Neil’s Nagging Again
These are four incredibly important topics pertinent to this brutally hot summer of 2023. Double-check to see that you’ve heeded them.
Sunscald of tree trunks
Thin-barked trees must have their trunks wrapped for their first couple of years in your landscape. The list includes red oaks, water oaks, Chinese pistachios, red maples (Acer rubrum) and several others.
These trees were grown pot-to-pot in nurseries before you bought and planted your tree in full sun in your landscape. Eventually, their bark will be thick enough to protect them, but for the first couple of years you will want to use paper or plastic tree wrap to shield them from sunscald.
Without the wrap their trunks will develop deep cracks on their west or southwest sides. Internal tissues will be exposed and the trees likely will be lost.
I deem this protection to be “non-negotiable.” I’m taking several calls and questions each week. Will yours be next? Wrap those trunks!
Chinch bugs are rampant right now in St. Augustine. They are the reason so many Texas lawns look like they’re burning up. It’s not because of high temperatures or sunlight. I shudder to think of next spring when people come out of hibernation and realize that their lawns aren’t greening up like they expect them to. Too often they forget that the St. Augustine went completely brown by mid-August and never got better. “The grass just burned up,” they will say. Or “Something ate it all up.”
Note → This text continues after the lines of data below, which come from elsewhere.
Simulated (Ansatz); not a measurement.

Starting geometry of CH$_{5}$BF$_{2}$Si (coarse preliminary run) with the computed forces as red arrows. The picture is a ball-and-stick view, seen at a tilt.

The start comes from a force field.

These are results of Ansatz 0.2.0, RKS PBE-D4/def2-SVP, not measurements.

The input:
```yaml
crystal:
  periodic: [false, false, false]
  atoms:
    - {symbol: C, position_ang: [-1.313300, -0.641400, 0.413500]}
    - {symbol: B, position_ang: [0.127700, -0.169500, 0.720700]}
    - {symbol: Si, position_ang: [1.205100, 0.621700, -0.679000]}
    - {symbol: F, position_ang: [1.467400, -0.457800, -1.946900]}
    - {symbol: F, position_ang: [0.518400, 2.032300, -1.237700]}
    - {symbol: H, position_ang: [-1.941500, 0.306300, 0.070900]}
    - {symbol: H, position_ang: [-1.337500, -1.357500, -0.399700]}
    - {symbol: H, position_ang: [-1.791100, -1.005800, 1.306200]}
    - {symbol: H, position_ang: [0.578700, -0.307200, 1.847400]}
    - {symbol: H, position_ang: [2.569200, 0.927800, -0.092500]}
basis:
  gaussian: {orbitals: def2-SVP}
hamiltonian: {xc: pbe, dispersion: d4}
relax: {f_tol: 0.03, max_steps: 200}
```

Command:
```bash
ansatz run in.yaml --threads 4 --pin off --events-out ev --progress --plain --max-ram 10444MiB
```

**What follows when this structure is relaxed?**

I heard that all spring 2023 due to the fact that the really hot weather of summer 2022 came in at precisely the same time that all the spring rains abated last year. Everybody assumed it was the heat and drought that did in their St. Augustine. Truth was, those were contributing factors, but the people weren’t noticing that their lawns weren’t responding to watering. That should have been the telltale evidence that chinch bugs were wrecking the grass. They can destroy big parts of a yard within just a few days.
I’m seeing a lot of chinch bug damage currently, just like last year. See this information on my website. Scroll down a bit to see the outstanding chinch bug photos from Mississippi. Look for them and treat immediately with a liquid or granular insecticide labeled for chinch bugs if you find them.
Deep soakings for new plants
If you have shrubs or shade trees that you planted this year, water them by hand. Use a garden hose with a water breaker or water bubbler. This is another one of those non-negotiable subjects. Sprinkler irrigation alone will not be sufficient. If you use sprinklers, by the time you get the new plant’s soil ball soaked all the way down, the native soil that surrounds it will be waterlogged.
Instead, you should use the hose with the breaker or bubbler every two days at these current temperatures and soak every new plant set out in 2022 or 2023 thoroughly. When you’re through, come back past them and soak them again.
Your goal should be to apply an amount of water equal to the size of the pot from which they were planted. A 5-gallon plant would get 5 gallons. A 10-gallon plant would get 10 gallons, and so forth. Do so every two days at 100F and every 3 days at 95F.
Pre-emergents for winter weeds
Pre-emergent weedkiller applications can be pushed back by at least a week this year due to the high temperatures and lack of rainfall. No self-respecting winter weed is going to germinate under these current conditions.
I’m going to cover this more fully next week. From the looks of things in the extended forecasts, that will be soon enough. The one thing I would suggest is that you get your supply of Dimension, Halts or Balan granules purchased and ready if you don’t have them already.
Preemergent weedkillers are hard to find for this early fall treatment. Most nurseries, hardware stores and feed stores sell down or sell out entirely after the spring season. You may have to ask them to order them for you. Talk to the store owner or manager. (This is precisely why I always advise shopping with an independent local retail business instead of the big national chains.)